How to Uphold Your Legal Ethics in an Increasingly Commercialised Profession


Published on 28 June 2016
The tension, and in some cases, conflict, between a lawyer’s duty to the Court and duty to the Client, would be familiar to any graduate of a legal ethics class. The pressures of practice, particularly in an increasingly commercialised, competitive environment, accentuate the issues first raised by ethics class hypoethicals. Defending barristers and solicitors against civil claims and disciplinary proceedings is Nola Pearce’s specialty. As Special Counsel with Carter Newell, she is keenly aware of the ethical dilemmas faced by Australian lawyers. As well as being Chair of the Queensland Law Society’s Ethics Committee, Pearce regularly lectures in Professional Ethics for The College of Law’s Legal Practice Management Course.

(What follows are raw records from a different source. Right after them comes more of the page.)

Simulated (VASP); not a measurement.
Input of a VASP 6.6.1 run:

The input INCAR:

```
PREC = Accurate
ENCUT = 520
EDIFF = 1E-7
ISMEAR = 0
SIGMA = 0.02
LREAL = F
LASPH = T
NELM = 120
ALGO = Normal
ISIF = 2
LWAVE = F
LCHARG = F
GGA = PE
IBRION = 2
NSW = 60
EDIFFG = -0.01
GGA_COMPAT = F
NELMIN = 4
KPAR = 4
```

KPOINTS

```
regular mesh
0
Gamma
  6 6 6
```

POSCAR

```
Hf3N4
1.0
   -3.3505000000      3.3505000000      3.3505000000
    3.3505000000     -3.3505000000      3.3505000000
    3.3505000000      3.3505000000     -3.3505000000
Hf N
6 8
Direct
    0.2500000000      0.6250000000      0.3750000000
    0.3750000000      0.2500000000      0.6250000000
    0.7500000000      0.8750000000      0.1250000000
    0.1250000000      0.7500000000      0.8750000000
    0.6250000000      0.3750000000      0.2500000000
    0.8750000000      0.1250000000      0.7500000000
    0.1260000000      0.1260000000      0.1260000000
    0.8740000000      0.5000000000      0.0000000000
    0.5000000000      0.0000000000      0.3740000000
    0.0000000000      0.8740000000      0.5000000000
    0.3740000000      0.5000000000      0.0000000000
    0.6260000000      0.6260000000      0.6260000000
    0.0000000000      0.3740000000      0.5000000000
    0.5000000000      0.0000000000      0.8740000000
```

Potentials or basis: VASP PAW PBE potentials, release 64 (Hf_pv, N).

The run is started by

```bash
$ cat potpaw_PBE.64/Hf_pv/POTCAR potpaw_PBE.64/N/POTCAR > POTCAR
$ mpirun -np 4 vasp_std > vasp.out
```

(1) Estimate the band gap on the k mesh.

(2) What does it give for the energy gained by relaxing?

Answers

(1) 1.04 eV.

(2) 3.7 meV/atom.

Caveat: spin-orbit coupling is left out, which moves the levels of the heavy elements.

Insights spoke to Pearce for her advice on managing common ethical issues faced by lawyers, what she saw as emerging ethical issues, and how to ‘switch off’ in an age of constant connectivity, enabled by technology and exacerbated by competition and client demands. 

“A major objective is ensuring that lawyers (especially early career practitioners) at incorporated legal practices (ILPs) are not subject to shareholder-driven performance pressures which conflict with their duties to the Court and to the client,” said Pearce. To address this issue, Pearce urged firms to be supportive of practitioners’ duties, which must transcend the bare interests of shareholders. “This requires more than just lip service,” said Pearce, “and could include ethical boards or gatekeepers within the practice structure to independently review decisions or investigate lawyers’ concerns.”  

In-house lawyers often perceive conflicts between their duties to Court and client and can feel that the greater proximity of the client suggests priority over a Court they rarely see. Pearce also notes this misunderstanding of the primary duty, which extends beyond the physical Court to the administration of justice, can be an issue for purely transactional employers.  

“In-house lawyers may consider negotiating a paramountcy clause into their employment contracts which expressly recognises their first duty to the Court,” said Pearce. 

Regulatory and commercial pressures could stifle the learning and growth of lawyers – learning from mistakes is essential in any pursuit but carries particularly onerous penalties as a lawyer.  “Firms must find ways to nurture the spirit of their lawyers,” said Pearce, “to allow them to safely grow and in order to foster a true love of the profession.” 

As for a major ethical issue likely to emerge in the next decade, Pearce predicts cloud computing/data storage and the offshoring of service delivery may create new risks for client confidentiality.  Cyber risks, such as hacking and data leaks, may pose similar issues. 

On a more personal front, the ever-present nature of emails, cloud-based communication and work mobile phones may have resulted in client work creeping into lawyers’ personal time. This presents its own set of ethical issues – lawyer burnout may lead to ethical oversights; debriefing is an approach recommended by the Law Institute of Victoria. Insights spoke to Pearce on the issue. 

“Each lawyer must take responsibility for managing their own work/life balance,” advised Pearce. “If a particular matter is unfolding in a different time zone, major communications may need to occur at night from home – but then another period of the day must be quarantined for switching off. Choose carefully the clients and matters where you provide your mobile number and an offer to “call any time” – usually, that’s unnecessary, and can leave you feeling as though you’re never off duty. Firms should also take some responsibility for encouraging lawyers to unplug – unfocused responses to after-hours client emails or even lawyer burnout aren’t good for the bottom line.”